Java can recognize SIMD advantages of CPU; or there is just optimization effect of loop unrolling

huseyin tugrul buyukisik picture huseyin tugrul buyukisik · Jul 4, 2013 · Viewed 7.2k times · Source

This part of code is from dotproduct method of a vector class of mine. The method does inner product computing for a target array of vectors(1000 vectors).

When vector length is an odd number(262145), compute time is 4.37 seconds. When vector length(N) is 262144(multiple of 8), compute time is 1.93 seconds.

     time1=System.nanotime();
     int count=0;
     for(int j=0;j<1000;i++)
     {

             b=vektors[i]; // selects next vector(b) to multiply as inner product.
                           // each vector has an array of float elements.

             if(((N/2)*2)!=N)
             {
                 for(int i=0;i<N;i++)
                 {
                     t1+=elements[i]*b.elements[i];
                 }
             }
             else if(((N/8)*8)==N)
             {
                 float []vek=new float[8];
                 for(int i=0;i<(N/8);i++)
                 {
                     vek[0]=elements[i]*b.elements[i];
                     vek[1]=elements[i+1]*b.elements[i+1];
                     vek[2]=elements[i+2]*b.elements[i+2];
                     vek[3]=elements[i+3]*b.elements[i+3];
                     vek[4]=elements[i+4]*b.elements[i+4];
                     vek[5]=elements[i+5]*b.elements[i+5];
                     vek[6]=elements[i+6]*b.elements[i+6];
                     vek[7]=elements[i+7]*b.elements[i+7];


                     t1+=vek[0]+vek[1]+vek[2]+vek[3]+vek[4]+vek[5]+vek[6]+vek[7];
                     //t1 is total sum of all dot products.
                 }
             }
     }
     time2=System.nanotime();
     time3=(time2-time1)/1000000000.0; //seconds

Question: Could the reduction of time from 4.37s to 1.93s (2x as fast) be JIT's wise decision of using SIMD instructions or just my loop-unrolling's positive effect?

If JIT cannot do SIMD optimizaton automatically, then in this example there is also no unrolling optimization done automatically by JIT, is this true?.

For 1M iterations(vectors) and for vector size of 64, speedup multiplier goes to 3.5X(cache advantage?).

Thanks.

Answer

tmyklebu picture tmyklebu · Jul 4, 2013

Your code has a bunch of problems. Are you sure you're measuring what you think you're measuring?

Your first loop does this, indented more conventionally:

 for(int j=0;j<1000;i++) {
     b=vektors[i]; // selects next vector(b) to multiply as inner product.
                   // each vector has an array of float elements.
 }

Your rolled loop involves a really long chain of dependent loads and stores. Your unrolled loop involves 8 separate chains of dependent loads and stores. The JVM can't turn one into the other if you're using floating-point arithmetic because they're fundamentally different computations. Breaking dependent load-store chains can lead to major speedups on modern processors.
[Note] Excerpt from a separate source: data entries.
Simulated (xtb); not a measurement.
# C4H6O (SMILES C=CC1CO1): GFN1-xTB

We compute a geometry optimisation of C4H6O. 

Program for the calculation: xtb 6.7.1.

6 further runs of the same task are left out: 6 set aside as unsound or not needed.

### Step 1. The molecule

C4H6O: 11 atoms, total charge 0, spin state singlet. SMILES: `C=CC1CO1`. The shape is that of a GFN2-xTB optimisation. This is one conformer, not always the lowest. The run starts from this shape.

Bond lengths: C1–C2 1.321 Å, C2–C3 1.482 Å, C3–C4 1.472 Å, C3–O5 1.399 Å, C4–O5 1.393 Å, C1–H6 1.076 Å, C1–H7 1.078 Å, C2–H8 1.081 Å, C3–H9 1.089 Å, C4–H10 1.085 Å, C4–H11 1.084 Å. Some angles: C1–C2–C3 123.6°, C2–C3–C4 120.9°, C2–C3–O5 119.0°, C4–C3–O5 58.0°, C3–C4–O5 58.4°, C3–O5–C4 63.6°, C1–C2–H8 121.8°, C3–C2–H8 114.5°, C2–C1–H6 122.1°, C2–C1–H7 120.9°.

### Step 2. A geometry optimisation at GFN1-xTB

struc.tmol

Your rolled loop iterates over the whole vector. Your unrolled loop only iterates over the first (roughly) eighth. Thus, the unrolled loop again computes something fundamentally different.

I haven't seen a JVM generate vectorised code for something like your second loop, but I'm maybe a few years out of date on what JVMs do. Try using -XX:+PrintAssembly when you run your code and inspect the code opto generates.